FEC Invites Comment On Campaign Finance Laws At First Public Hearing
RACHEL MARTIN, HOST:
Now, what I'm about to tell you is not exactly headline news. The Federal Election Commission is holding a public hearing tomorrow. What is surprising is that the hearing really is public. Thousands of Americans have already written to the commission with strong opinions about the role money plays in politics, and with so much interest, tomorrow's meeting could be standing room only. NPR's Peter Overby reports.
PETER OVERBY, BYLINE: Most witnesses at FEC hearings arrive by cab or even by foot. Susan Grogan is coming from the far tip of Southern Maryland - 70 miles on a rural highway. It'll be her first time appearing at the FEC.

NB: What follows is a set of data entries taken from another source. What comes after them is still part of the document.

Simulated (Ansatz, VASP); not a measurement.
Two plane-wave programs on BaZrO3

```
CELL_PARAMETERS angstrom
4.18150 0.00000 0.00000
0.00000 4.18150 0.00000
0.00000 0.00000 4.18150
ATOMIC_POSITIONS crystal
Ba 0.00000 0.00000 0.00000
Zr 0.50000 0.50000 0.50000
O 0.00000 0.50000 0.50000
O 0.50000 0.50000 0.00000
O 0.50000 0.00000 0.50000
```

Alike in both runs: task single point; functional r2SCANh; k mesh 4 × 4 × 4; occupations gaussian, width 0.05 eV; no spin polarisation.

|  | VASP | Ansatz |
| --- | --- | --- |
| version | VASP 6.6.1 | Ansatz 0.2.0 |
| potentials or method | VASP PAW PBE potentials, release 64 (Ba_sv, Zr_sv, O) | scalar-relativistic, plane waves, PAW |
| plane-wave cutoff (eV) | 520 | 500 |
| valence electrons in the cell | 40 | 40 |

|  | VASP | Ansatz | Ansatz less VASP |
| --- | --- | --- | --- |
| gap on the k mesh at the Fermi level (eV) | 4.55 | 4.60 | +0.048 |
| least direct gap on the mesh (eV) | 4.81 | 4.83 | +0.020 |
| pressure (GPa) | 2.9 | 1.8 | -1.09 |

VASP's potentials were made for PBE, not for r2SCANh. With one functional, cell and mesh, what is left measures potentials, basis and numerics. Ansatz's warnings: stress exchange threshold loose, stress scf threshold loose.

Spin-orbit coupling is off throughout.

SUSAN GROGAN: Why now? I think because I've gotten a little fed up.
OVERBY: Fed up, she says, with the big, unregulated and sometimes secret contributions that flow into congressional and presidential elections. Grogan studies election law in her job as a political science professor at St. Mary's College of Maryland. It's a public college with 1,900 students.
GROGAN: I've watched the - I guess evisceration is the best way to put it - of campaign finance law in recent years.
OVERBY: She's referring to the wild growth in unregulated money, thanks to the Supreme Court's Citizens United decision, other court rulings and sympathetic actions by Congress and the FEC itself. So last October, when the commission posted an invitation for people to send in comments on several issues...
GROGAN: I started writing the commentary.
OVERBY: And joining her in the 10,000-word document were two students and a former student from her Parties and Elections class.
GROGAN: One of them suggested a couple of paragraphs that went into the final comment. I think the others were a little shy.
OVERBY: Grogan also has something to admit.
GROGAN: That I did end up in some scolding of the commission in the commentary.
OVERBY: Although the FEC didn't get a record number of comments, it got a lot.
ANN RAVEL: Thirty-two-thousand - over 32,000 comments.
OVERBY: This is FEC chair Ann Ravel, one of the three Democratic appointees. There are also three Republican appointees. The commission was designed to be vulnerable to partisan deadlock. Ravel is trying to refocus the FEC's attention. She says it caters too much to lawyers and consultants for politicians.
RAVEL: I believe that the client base is the American public because we have to serve their interests.
OVERBY: Like the comment, the hearing is part of that outreach. It won't have the star power that comedian Stephen Colbert brought to the FEC in 2011 when he came for a ruling on his super PAC. After the meeting he went out in front of the FEC Building and held an impromptu fundraiser.
(SOUNDBITE OF ARCHIVED RECORDING)
STEPHEN COLBERT: I am a super PAC, and so can you.
OVERBY: Now, Ravel says extra seats are being squeezed into the little hearing room and two overflow spaces are being set up. Tomorrow, there will be extensive testimony from campaign professionals.
RAVEL: But also from members of the public who have a really acute interest in the issues that the FEC oversees.
OVERBY: Republican Commissioner Caroline Hunter has doubts. She says the written comments tend to address issues that the FEC isn't considering or issues that involve First Amendment concerns beyond the agency's jurisdiction.
CAROLINE HUNTER: We're not likely to do anything that we perceive to be contrary to statute or the Constitution.
OVERBY: And Hunter doubts the hearing will change things at the FEC.
HUNTER: Probably not because a lot of the comments that I anticipate hearing will be about things that are more properly before Congress.
OVERBY: The commission has scheduled an extra-long, open-ended hearing day. The public is supposed to get at least two hours of speaking time. Peter Overby, NPR News, Washington.